Quinn: Pension costs, tax loss pave $3.4 billion in cuts

SHARE Quinn: Pension costs, tax loss pave $3.4 billion in cuts

SPRINGFIELD-Maybe Gov. Pat Quinn’s virtual pension python – ‘Squeezy’

– was right all along.

In a newly released report, Quinn’s budget office showed that rising

pension costs and the 2015 expiration of a temporary 2-percent income

tax hike translate to $3.4 billion in cuts to education, health care

and public safety between now and mid-2017.

“I think (the report) speaks for itself,” said Abdon Pallasch, Quinn’s

assistant budget director. “It’s the first time you’ve

seen how deep the cuts really are.”

By far, education and health care face the bleakest outlook from the

state’s fiscal freefall. By the administration’s estimate, state

spending on schools will drop $1.8 billion during the next three years

while health care spending will face $1.1 billion in cuts.

In that same three-year window, those big spending drops are joined by

nearly 13-percent less for human services; almost 36 percent less for

government services not including state pension or health costs; $268

million (18.7 percent) less to public safety; $24 million (30.8

percent) less to economic development; and $12 million (19.4 percent)

less to natural resources.

The grim assessment, laid out in a report released by the

administration late Friday, offers a likely glimpse of what next

year’s budget may look like under Quinn. The governor is scheduled to

lay out his Fiscal 2014 budget plan to state lawmakers on March 6.

Despite a last-minute effort last week in the waning hours of the 97th

General Assembly, Quinn was not able to bring sides together on

reaching any agreement to reign in state pension benefits, instead

allowing the debate to spill into the new legislative session.

“If the economy picks up, that helps,” Pallasch said. “Pension reform

helps, which is one of the main issues we’re focusing on.”

By 2016, without bridling in state pension costs, the report said the

state will pay $1.1 billion more to K-12 and university teachers’
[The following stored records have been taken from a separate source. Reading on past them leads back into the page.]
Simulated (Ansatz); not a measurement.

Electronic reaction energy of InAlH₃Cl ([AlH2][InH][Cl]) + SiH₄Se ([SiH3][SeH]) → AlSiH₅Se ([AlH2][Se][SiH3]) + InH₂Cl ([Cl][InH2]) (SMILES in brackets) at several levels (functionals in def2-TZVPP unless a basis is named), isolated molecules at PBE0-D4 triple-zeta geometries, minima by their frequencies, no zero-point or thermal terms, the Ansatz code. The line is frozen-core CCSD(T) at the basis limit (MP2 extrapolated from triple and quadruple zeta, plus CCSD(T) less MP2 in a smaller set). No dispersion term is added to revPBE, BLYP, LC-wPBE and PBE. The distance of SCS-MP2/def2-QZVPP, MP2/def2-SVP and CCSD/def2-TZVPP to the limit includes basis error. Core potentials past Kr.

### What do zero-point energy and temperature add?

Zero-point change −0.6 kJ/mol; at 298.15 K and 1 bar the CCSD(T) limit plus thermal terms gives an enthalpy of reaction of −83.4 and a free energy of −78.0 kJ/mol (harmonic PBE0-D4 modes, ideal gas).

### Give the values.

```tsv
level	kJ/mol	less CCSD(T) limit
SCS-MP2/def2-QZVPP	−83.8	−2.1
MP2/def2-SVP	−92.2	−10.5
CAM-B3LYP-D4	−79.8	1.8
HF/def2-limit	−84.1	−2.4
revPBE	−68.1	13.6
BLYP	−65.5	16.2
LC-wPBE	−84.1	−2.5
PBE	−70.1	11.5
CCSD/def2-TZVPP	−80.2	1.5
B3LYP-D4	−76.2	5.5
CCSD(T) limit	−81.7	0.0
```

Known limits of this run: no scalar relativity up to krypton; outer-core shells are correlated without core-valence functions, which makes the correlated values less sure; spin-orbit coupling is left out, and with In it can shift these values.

pensions and $322 million more to state employees’ pensions than it

will pay this year, increases of 27.7 percent and 28.1 percent,

respectively.

A spokesman for the union representing the largest bloc of state

employees said the new estimates demonstrate Springfield’s urgent need

for more money.

“It shows that the state’s real challenge is the loss of revenue with

a scheduled expiration of the income tax,” Anders Lindall, a spokesman

for AFSCME Council 31, said Monday.

Lindall, side-stepping the organization’s stance on extending the tax

hike, said AFSCME Council 31 still supports a proposal from the We Are

One Illinois coalition that he said will raise $2 billion per year

from closing corporate tax breaks and $350 million in higher employee

pension contributions.

“The only alternative from Gov. Quinn to the unacceptable cuts to

public services, is to welsh on pension promises made to retired

teachers, caregivers and other public employees,” Lindall said.

Payments to the state’s pension systems become harder with the state

expecting nearly $4 billion less in personal and corporate income tax

revenue over the next three years because of the phasing out of the

temporary income tax increase imposed in 2011.